Liberals Worried About Their Future
It was clear by now why the novel satisfied the Award Committee which might have had the liberal agenda of opening trade, playing with the enemy and cultural exchange in mind. With the rise of social media writers and Hindus getting control of Ram Janmabhoomi, fear has taken over liberals about their future. There is also fear that there will be demand that looted wealth of India should be returned. It seems that the award has a motive to promote literature which suits their agenda. A bigger plan is being executed to expand the market of their preferred language by penetrating the market of other languages by promoting translated work but not the original literature.
To verify it further, I did more research and found that Tomb of Sand has been translated into English by Daisy Rockwell and published in 2021, while the original book Ret Samadhi was written in 2018. So efficient is the Search Committee that it took no time to identify the translated work as early as March 10, 2022. The translated work is among 13 books shortlisted.
Finally, the book became the first Hindi-language translated novel to win the International Booker Prize.

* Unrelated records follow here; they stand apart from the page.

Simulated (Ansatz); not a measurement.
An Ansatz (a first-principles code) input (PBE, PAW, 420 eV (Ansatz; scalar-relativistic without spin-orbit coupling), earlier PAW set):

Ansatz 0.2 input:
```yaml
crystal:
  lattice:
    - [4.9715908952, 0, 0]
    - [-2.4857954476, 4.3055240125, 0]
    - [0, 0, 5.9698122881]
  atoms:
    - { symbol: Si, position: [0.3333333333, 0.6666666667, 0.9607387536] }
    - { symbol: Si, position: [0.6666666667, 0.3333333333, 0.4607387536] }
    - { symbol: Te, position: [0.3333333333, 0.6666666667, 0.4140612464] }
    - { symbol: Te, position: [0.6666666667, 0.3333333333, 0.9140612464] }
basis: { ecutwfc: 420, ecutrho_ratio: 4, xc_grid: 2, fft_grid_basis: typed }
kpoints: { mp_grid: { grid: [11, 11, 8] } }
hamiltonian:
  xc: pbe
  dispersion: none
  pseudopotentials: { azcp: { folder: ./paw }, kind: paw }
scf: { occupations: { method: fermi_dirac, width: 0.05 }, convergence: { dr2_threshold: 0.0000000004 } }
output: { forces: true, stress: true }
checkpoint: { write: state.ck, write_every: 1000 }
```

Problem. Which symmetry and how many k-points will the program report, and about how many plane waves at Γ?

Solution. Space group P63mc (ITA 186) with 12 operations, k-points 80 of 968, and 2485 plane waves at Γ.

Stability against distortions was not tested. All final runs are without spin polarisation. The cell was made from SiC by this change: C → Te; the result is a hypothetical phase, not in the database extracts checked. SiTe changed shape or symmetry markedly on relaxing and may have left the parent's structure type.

Incidentally, the reader who purchased it on Amazon has given it a rating of four stars out of five. We may forgive the poor reader who spends the money and reads the book but rate it second best as he may not be the master of judging literature. But the surprising part is the novel and authors do not appear in the best ten performers for 2019. The living authors in the list are Satya Vyas and Amish Tripathi along with Rabindra Nath Tagore and Premchand. Google search for leading women writers also indicate 10 names and our pride of Booker Prize winner Geetanjali’s name is not there. I tried many times with different key words without success. The name Krishna Sobti, the guru of our prize winner, did appear in this list.
Gandhi Was Denied the Award
Being fully satisfied that the exercise is having some hidden agenda, I felt that the Selection Committees look into those books which have a certain narrative and indulge in lobbying. If we go by our experience with the Oscar awards then we can assume the translator might have played a major role as done by Sir Richard Attenborough for the movie Gandhi. It could get the global award due to his capacity to approach and influence the jury. Our real Gandhi could never get a Nobel Prize despite being the greatest leader of last century.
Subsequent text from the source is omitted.